How to Read/Write 64-Bit Registers using 32-Bit Windows XP

I am running Windows XP (32-bit) and have multiple 64-bit PCI devices in the system. In the past I have used READ_REGISTER_ULONG to read 32-bits at a time from PCI devices. However, since these devices are 64-bit, I need to read or write the full 64-bits at a time. I see that the HAL library also has a function called READ_REGISTER_ULONG64(), but apparently it’s only available in 64-bit versions of Windows.

I know 64-bit PCI devices have been around for a LONG time, while 64-bit Windows operating systems have only been around for a handful of years. So in the past how would a person read/write the full 64-bit data path to/from a PCI device? Maybe I’m missing something obvious since I’m new to driver development. Also, to be clear I’m not talking about 64-bit addresses; I only use 32-bit addressing, just need to do full 64-bit data transfers.

Thanks!!
Ryan

Ryan Patterson wrote:

I am running Windows XP (32-bit) and have multiple 64-bit PCI devices in the system. In the past I have used READ_REGISTER_ULONG to read 32-bits at a time from PCI devices. However, since these devices are 64-bit, I need to read or write the full 64-bits at a time. I see that the HAL library also has a function called READ_REGISTER_ULONG64(), but apparently it’s only available in 64-bit versions of Windows.
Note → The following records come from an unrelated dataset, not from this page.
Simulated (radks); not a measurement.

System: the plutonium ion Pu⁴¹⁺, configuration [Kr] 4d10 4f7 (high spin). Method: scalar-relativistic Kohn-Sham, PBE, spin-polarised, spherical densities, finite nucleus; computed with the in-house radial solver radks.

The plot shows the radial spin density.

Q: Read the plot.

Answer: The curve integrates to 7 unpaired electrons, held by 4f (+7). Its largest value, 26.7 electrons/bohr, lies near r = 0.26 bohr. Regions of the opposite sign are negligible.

I know 64-bit PCI devices have been around for a LONG time, while 64-bit Windows operating systems have only been around for a handful of years. So in the past how would a person read/write the full 64-bit data path to/from a PCI device? Maybe I’m missing something obvious since I’m new to driver development. Also, to be clear I’m not talking about 64-bit addresses; I only use 32-bit addressing, just need to do full 64-bit data transfers.

64-bit PCI means 64-bit addressing, not 64-bit data. There is no
instruction in the standard x86 instruction set that does an atomic
64-bit read, in large part because there are no 64-bit registers in
which to put the data. If your hardware requires atomic access to
64-bit wide registers, I would call that a design flaw.

You can try rolling your own using the MMX moveq instruction, but I
think you have a problem.


Tim Roberts, xxxxx@probo.com
Providenza & Boekelheide, Inc.

and

Wow… that’s seriously confusing. No disrespect intended, but do you really understand what you’re talking about here? Or, like, are you a new driver writer and some dude handed you a board and told you to write the driver for it? I ask because you’ve left out lots of what I would consider to be the vital information.

A couple of questions:

  1. Your device has 64-bit wide REGISTERS? They’re really 64-bits? In the hardware manual? And that’s the only way they’re addressed? That’s probably not a great design. In systems where there are 64-bit wide values, the registers are usually divided into 2, 32-bit registers. I’ve, personally, never seen a device with a 64-bit wide register. Are you SURE this is what you have?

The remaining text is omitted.